If you can’t afford to lose some of your money, a savings account is a great place to put it. (Getty Images)
When people talk about investing, they’re often referring to stocks, bonds, real estate, precious metals or foreign currency. Those investment vehicles can offer a nice long-term return on your money, but they come with disadvantages. They can be incredibly volatile. They can carry quite a bit of risk. Often, there’s a significant amount of money needed for even a minimum investment. Sometimes it can be tricky to get your money out of the investment. Those are all significant disadvantages that are overlooked when people get excited about the potential for huge returns.
On the other side of the spectrum is the humble savings account. It’s not glamorous. In fact, it’s pretty boring – so boring that many people don’t even qualify it as an investment, though like any other investment, it’s a method of putting aside money for the future in order to create or preserve wealth. And it is an investment option that takes care of virtually every problem mentioned above.

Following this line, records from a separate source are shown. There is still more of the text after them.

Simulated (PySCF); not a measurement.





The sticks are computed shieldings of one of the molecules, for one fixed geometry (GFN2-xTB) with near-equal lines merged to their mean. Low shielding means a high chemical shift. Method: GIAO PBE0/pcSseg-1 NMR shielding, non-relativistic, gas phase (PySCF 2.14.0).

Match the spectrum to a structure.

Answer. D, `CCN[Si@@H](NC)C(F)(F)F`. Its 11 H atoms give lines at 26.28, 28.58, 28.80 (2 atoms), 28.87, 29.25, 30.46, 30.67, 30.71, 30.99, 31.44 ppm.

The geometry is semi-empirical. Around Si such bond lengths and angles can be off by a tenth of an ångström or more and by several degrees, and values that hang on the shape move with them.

Many people overlook savings accounts because of the relatively low long-term returns that one can expect from a savings account compared to the anticipated returns of other long-term investments. Often, savings accounts return a rate below inflation. However, a number of other advantages of savings accounts make up for that relatively low return.
Let’s take a closer look.
It’s FDIC-insured. What this means is that for the first $250,000 you have in a savings account, you’re automatically insured by the Federal Deposit Insurance Corporation against the failure of your bank. If your bank were to go out of business, the money in your account would be safe. You would either be paid that money directly or, more likely, a new account would be opened for you at another bank with the same balance as before.
Simply put, you’re not going to lose money in your savings account if a business fails. The same cannot be said of many other investments.
It’s low-risk. Savings accounts, by their very nature, don’t lose money. In many investments, you’ll lose money over the course of individual days, weeks, months or even years. But with a savings account, your balance won’t go down. It will only go up. (That is, until you take money out, of course.)
This is a huge mark in a savings account’s favor during a downturn in the stock market, bond market or real estate market. In 2008, when the S&P 500 dropped nearly 40 percent of its value in a single year, savings accounts everywhere held all of their value and even increased in value.
The advantage of savings accounts here is that they’re safe from volatility. If it is imperative that you not lose value in your investment in the short term, then a savings account will accomplish that wonderfully. Investments in the stock market, real estate and other products often lose value over the course of a year – or even three-year or five-year periods. That won’t happen in a savings account.
If you can’t afford to lose some of your money, a savings account is a great place to put it.
That’s not true for many other investments. Even the more liquid ones can take several days to get money into your pocket (or, more accurately, into your checking account). Some investment products, such as real estate properties, can take months or years to sell off, so that you have your money in hand.
This is why many people use their savings accounts as an emergency fund. When an emergency comes, they can easily access those funds and immediately have the cash they need to deal with urgent life problems. That often doesn’t work with other investments.
It does earn a return (albeit a small one). While a savings account doesn’t earn a big return, it can earn a small one – as much as 2 percent, depending on the bank.
That’s not a big flashy number like you might earn in the stock market, but it’s a steady and reliable number. You’ll earn that return like clockwork, and it won’t ever dip on you (unless your bank notifies you that it’s adjusted rates). In fact, in recent months, savings account rates have been rising steadily. That’s far better than the alternative of just stashing cash in your mattress.
It doesn’t require a big initial investment. Many investments, such as real estate properties and mutual funds, require a significant amount of money as an initial investment. For example, the Vanguard Total Stock Market Index Fund requires a $3,000 initial investment. Most real estate investments are quite expensive, often requiring a mortgage in order for most people to be able to afford them.
You’re not going to get rich from a savings account, but you’re not going to lose your shirt, either. A savings account is a safe place to put your money when you can’t afford to lose any or think you’ll need it in an emergency. It’s also a good place to put some of your investments as a hedge against losses – you can’t lose everything if some of your money is in an ordinary savings account, after all. It is a great short-term option.
Don’t overlook the virtues of the ordinary savings account. It can and should be a part of your financial plans.